Although it is listed as equity in financial statements, preferred stock—unlike common stock—does not give the holder an ownership interest in the company, which is why preferred stockholders do not have the right to vote for the board of directors except under special circumstances.
Preferred stock is a hybrid security that shares characteristics of both bonds and stocks. Preferred stocks differs from bonds in the following ways:
The dividend, which refers to the payments that are equivalent to interest payments, is paid quarterly instead of semi-annually.
Preferred stock is issued in smaller denominations—usually $25-$100, although some issues can have much larger denominations.
Dividend payments can be suspended when the company is distressed.
Because dividends are a distribution of a company's earnings—not interest—they have different tax characteristics.
Most preferreds have no stated maturity; thus, they are sometimes referred to as a perpetuity.
Companies issue preferred stock to appeal to investors who want income and greater safety, but issuing preferred stock instead of bonds gives the company more flexibility. If the company is financially stressed, it can skip dividend payments to preferred stockholders, but not to bondholders. Oftentimes, preferred stock is issued when a company is having financially difficulties. It brings in more money at a time when the company needs it, but it doesn't obligate a company to future payments in the way that bonds do.
Preferred stock is much like common stock, but preferred stockholders usually have no voting privileges, but they do have priority for dividends and for the proceeds of any corporate liquidation should the company fail. In the event of liquidation, if there are assets left over after paying creditors, then preferred stockholders will at least get par value of their stock back or a specified amount more, and may also include dividend in arrears, depending on the preferred stock contract, before anything is paid to common stockholders. Sometimes, preferred stock is issued in classes with different seniority in the event of bankruptcy. First preferred has seniority over all other stockholders, and second preferred is senior to all other stockholders except first preferred. In most company bankruptcies, however, there are no assets, after paying creditors, for either preferred or common stockholders.

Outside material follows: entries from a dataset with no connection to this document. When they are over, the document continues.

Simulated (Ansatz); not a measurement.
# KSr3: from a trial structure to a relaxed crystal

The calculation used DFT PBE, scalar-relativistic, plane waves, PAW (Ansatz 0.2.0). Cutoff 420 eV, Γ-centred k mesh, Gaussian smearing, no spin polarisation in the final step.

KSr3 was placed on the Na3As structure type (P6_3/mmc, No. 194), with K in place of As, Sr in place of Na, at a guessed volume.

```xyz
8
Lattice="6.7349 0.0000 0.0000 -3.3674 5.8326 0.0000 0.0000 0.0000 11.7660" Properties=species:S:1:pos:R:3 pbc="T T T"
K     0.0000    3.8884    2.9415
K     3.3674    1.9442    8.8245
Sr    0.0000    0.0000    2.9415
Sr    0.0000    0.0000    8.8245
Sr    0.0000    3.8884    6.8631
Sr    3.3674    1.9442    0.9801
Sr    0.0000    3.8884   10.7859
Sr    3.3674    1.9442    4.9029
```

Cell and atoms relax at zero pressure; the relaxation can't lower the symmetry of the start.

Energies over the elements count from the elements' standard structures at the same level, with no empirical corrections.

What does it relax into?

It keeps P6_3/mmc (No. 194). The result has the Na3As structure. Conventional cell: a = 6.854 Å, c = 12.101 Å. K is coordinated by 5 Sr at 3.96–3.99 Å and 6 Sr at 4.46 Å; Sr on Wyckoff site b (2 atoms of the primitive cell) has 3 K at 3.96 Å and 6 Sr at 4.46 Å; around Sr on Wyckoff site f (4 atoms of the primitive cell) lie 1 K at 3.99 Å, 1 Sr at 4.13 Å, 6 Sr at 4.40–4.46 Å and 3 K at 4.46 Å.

Preferred stock is rated by the same nationally recognized statistical rating organizations, such Moody's or Standard and Poor's, that rate bonds. However, the ratings for preferred stock are specific to the issue rather than the issuer. The ratings between the issuer's bonds and preferred stock may differ because a credit rating is used, in part, to determine the probability that the issuer will continue making payments. Because the issuer must make interest payments on bonds, but can suspend payments on preferred stock if financially stressed, it is more probable that interest payments will be made over dividend payments; ergo, the usually higher credit rating for bonds from the same issuer.
Although most preferred stock has no stated maturity, most issues have a sinking fund provision, where a certain number of issues, or a certain percentage of the original issue number, is retired periodically, usually annually, by the sinking fund. If prevailing interest rates are higher than the stock's dividend rate, then the fund will purchase the shares in the open market. However, if interest rates are lower, or if not enough shares are available in the secondary market to satisfy the number of shares required, then shares will be selected at random, and a call notice given to the stockholder. Some sinking fund provisions also have a double-up option that allows the issuer to double the number of shares retired within the period. Note that with a sinking fund provision, there is no call premium, and the specified number of shares must be retired regardless of prevailing interest rates.
The main tax advantage is to corporations who purchase preferred stock. Federal tax law allows a qualified corporation to exclude 70% of dividend income received from other corporations from their gross income—referred to as the inter-corporate dividends received deduction (DRD). Therefore, only 30% of the income is subject to federal income tax.
ABC Corporation, in the 35% tax bracket, receives $1,000,000 of stock dividend in 2006. If it had to pay tax on the entire $1,000,000, the tax would equal .35 x 1,000,000 = $350,000. But since it can take advantage of the DRD, where only 30% of that income is taxable, it only has to pay .35 x .30 x 1,000,000 = $105,000, a savings of $245,000. A nice tax break!
This tax advantage allows the issuer to pay a lower yield, saving it some money, even though the dividend payments are treated as a distribution of earnings for tax purposes, and is, therefore, not deductible for the issuer.
There is some preferred stock, issued before October 1, 1942, where the DRD is only 42%. These issues are referred to as old money, but almost all preferred stock today is new money, where the DRD is 30%. Partial money referred to a small set of issues that consisted of both old and new money.
Preferred stock is preferred because preferred shareholders have first claims to any dividends and company assets, if liquidation occurs, over the common stockholder. However, creditors still get paid before preferred shareholders. The dividend for the common stock may fluctuate from year to year, or even from quarter to quarter, but the preferred dividend, or at least the dividend rate, is fixed by contract. Preferred stockholders get their dividend before any dividends are paid on common stock. However, dividends are not guaranteed even to preferred stockholders.
If payments are suspended for cumulative preferred stock, then the dividends in arrears may be paid later if the financial status of the company recovers, but it must be paid before any dividend is paid to common stockholders. The company must have earnings and the board of directors must declare a dividend before any liability for the payments is recognized. Thus, dividend in arrears is not recognized as a liability in its financial statements until a dividend is declared, but it should be listed in the company's financial statements. For noncumulative preferred stock, the payments are simply forfeited. The suspension of payments does not force a company into bankruptcy as the suspension of interest payments would.
Unlike common stock, the par value of preferred stock is more significant to the stockholder because the dividend rate is usually expressed as a percentage of the par value, which doesn’t vary with the market price. If the stock has no par value, then the dividend will be stated as a fixed sum per share. Although almost all public preferreds issued before 1982 had a fixed dividend rate or a fixed dividend amount, most preferreds issued today have an adjustable dividend rate, that is usually pegged to some other interest rate, such as a particular class of U.S. Treasury.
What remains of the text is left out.